May 7, 2020:- A federal judge provided a welcome victory for the rights of free speech and access to the courts yesterday. Judge Stearns of the U.S. District Court for the District of Massachusetts issued an injunction prohibiting Maura Healey (the Massachusetts Attorney General ) from enforcing “emergency” regulations that would have prevented debt collectors from making phone calls to debtors and from going to court.
Claiming authority under the Consumer Protection Act (M.G.L. c. 93A) Healey had issued “emergency” regulations that were exempt from the notice-and-comment requirement that usually allows the public to weigh in. These were in addition to, not instead of, the comprehensive debt-collection regulations that already govern this area of economic activity. The new regulations purported to ban debt collection agencies from calling debtors and taking them to court for the duration of the open-ended state of emergency that Governor Charlie Baker proclaimed on March 10.

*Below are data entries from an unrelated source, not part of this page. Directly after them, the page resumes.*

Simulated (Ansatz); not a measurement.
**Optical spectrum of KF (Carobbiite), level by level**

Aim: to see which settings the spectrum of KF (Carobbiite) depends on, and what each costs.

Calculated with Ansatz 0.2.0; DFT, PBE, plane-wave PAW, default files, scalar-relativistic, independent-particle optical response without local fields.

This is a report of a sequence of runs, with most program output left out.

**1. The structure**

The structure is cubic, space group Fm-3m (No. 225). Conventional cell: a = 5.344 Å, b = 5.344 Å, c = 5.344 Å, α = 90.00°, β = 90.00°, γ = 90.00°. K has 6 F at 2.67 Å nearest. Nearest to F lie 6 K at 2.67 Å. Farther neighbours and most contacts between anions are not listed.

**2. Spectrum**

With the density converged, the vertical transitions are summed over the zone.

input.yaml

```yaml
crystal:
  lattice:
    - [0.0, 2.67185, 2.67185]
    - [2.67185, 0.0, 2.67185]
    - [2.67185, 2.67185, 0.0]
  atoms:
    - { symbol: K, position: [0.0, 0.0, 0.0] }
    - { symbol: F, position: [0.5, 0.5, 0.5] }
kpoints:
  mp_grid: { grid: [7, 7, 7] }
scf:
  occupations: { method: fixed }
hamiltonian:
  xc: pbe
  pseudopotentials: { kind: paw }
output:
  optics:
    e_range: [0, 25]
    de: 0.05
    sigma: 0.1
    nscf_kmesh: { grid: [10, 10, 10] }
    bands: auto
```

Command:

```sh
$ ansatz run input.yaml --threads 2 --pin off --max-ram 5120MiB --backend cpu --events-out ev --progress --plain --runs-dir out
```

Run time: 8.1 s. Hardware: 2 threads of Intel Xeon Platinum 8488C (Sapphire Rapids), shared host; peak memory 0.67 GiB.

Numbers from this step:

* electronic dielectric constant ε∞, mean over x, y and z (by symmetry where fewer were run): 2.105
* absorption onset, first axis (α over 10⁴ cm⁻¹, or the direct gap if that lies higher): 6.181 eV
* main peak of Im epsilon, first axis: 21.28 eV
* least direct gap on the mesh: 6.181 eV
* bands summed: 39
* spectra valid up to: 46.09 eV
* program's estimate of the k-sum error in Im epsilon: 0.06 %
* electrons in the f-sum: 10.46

Because the regulations interfered with constitutionally-guaranteed rights of speech, petitioning, and access to the courts, ACA International asked the federal court for an injunction. The judge noted that one of the supposed justifications for the regulation (“vouchsafing the financial wellbeing of Massachusetts residents”) had little apparent connection to the AG’s attempt to prohibit one particular form of communication with debtors, namely the telephone. In fact, none of the reasons that the AG offered could justify burdening the commercial speech of professional debt collectors (as opposed to other people trying to collect debts, which the regulation exempted).
With regard to the AG’s rationale for barring the courthouse doors to one class of litigants (i.e. that there is a state of emergency), the judge quoted from a decision of the Supreme Court of the United States: “Emergency does not create power… Constitutions cannot be changed by events alone.”
There are similarities between the debt-collection regulations and Chapter 65, the Legislature’s eviction moratorium. Chapter 65 bars one class of litigants from going to court to seek possession of their real estate for nonpayment of rent (but allows them to seek repossession where a tenant’s criminal activity/lease violations “may impact the health or safety” of another person). Similarly it bans them from sending tenants notices to quit for nonpayment of rent (but not where criminal activity/lease violations “may impact the health or safety” of another person).
Might a court use the same line of reasoning to strike down the part of Chapter 65 that bans landlords from issuing notices to quit and going to court for summary process?
Certainly, there is a difference between a regulation and a statute. But the principle that an officer of state government may not use the state of emergency as an excuse to strip away basic constitutionally-guaranteed rights should apply with equal force to the Legislature. Landlords should take hope from the ruling.